The University of Georgia will share a $12.3 million grant with the University of Texas at Austin to develop and launch a new collaborative pilot program designed to identify, implement, and evaluate best practices for recruiting, retaining and graduating Hispanic students. The grant is administered by the Hispanic Scholarship Fund and supported by the Lilly Endowment, Inc.
"Georgia's Hispanic population has grown 300 percent in the last decade and is the third-fastest growing in the country," said UGA President Michael F. Adams. "Our ability to identify and participate in innovative programs that better serve the Hispanic community will benefit not only our state, but the country."
The University of Georgia was selected to conduct the pilot program because of the burgeoning Hispanic population in Georgia, where the university is situated. The program will be compared to the practices in place at the University of Texas at Austin, which has a long history of attracting and retaining students from an established Hispanic community.
"As the number of Latino students in Texas continues to rise and the university explores how it can improve graduation rates among Hispanic students, relationships with organizations such as the Hispanic Scholarship Fund are important to our success," said University of Texas at Austin president Larry Faulkner. "We look forward to building on current programs whose aims are to retain and support our Latino students."

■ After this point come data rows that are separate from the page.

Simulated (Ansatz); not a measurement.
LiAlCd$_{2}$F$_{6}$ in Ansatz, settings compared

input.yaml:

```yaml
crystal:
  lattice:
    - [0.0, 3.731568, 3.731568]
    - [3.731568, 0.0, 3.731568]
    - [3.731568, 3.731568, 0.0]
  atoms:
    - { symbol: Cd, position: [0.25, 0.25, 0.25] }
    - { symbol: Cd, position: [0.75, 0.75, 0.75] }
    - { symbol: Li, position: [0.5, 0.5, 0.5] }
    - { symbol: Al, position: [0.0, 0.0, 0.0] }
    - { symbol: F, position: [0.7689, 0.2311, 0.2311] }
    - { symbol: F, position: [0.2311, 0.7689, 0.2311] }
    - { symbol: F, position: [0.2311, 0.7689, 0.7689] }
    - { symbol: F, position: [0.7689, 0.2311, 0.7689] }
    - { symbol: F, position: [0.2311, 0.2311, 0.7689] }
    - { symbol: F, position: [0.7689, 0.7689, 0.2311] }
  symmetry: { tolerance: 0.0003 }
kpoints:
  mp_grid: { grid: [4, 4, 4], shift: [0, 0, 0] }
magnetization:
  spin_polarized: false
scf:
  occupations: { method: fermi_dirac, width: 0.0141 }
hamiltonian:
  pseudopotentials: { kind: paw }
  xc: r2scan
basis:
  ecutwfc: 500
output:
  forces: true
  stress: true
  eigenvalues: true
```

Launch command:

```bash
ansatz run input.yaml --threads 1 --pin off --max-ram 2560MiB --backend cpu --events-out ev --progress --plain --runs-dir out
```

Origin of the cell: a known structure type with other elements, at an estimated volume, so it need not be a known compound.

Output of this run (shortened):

The grant was part of $22 million in funding announced today at a ceremony in Washington, D.C. by the Hispanic Scholarship Fund to commemorate the organization's 30th anniversary. U.S. Secretary of Education Margaret Spellings was present to commend the organization on its mission of building a college-going culture among Hispanic families, ensuring more Hispanics enroll in college, and providing support to help Hispanics earn their degrees.
"In our first 30 years, we were fortunate to have tremendous support from major corporations throughout America, and for that we are grateful," said HSF President and CEO Sara Martinez Tucker. "Today, with major foundations joining them, we will be able to continue to invest in the future of some of our nation's most promising young people, in ways that will yield returns on those investments for many years to come."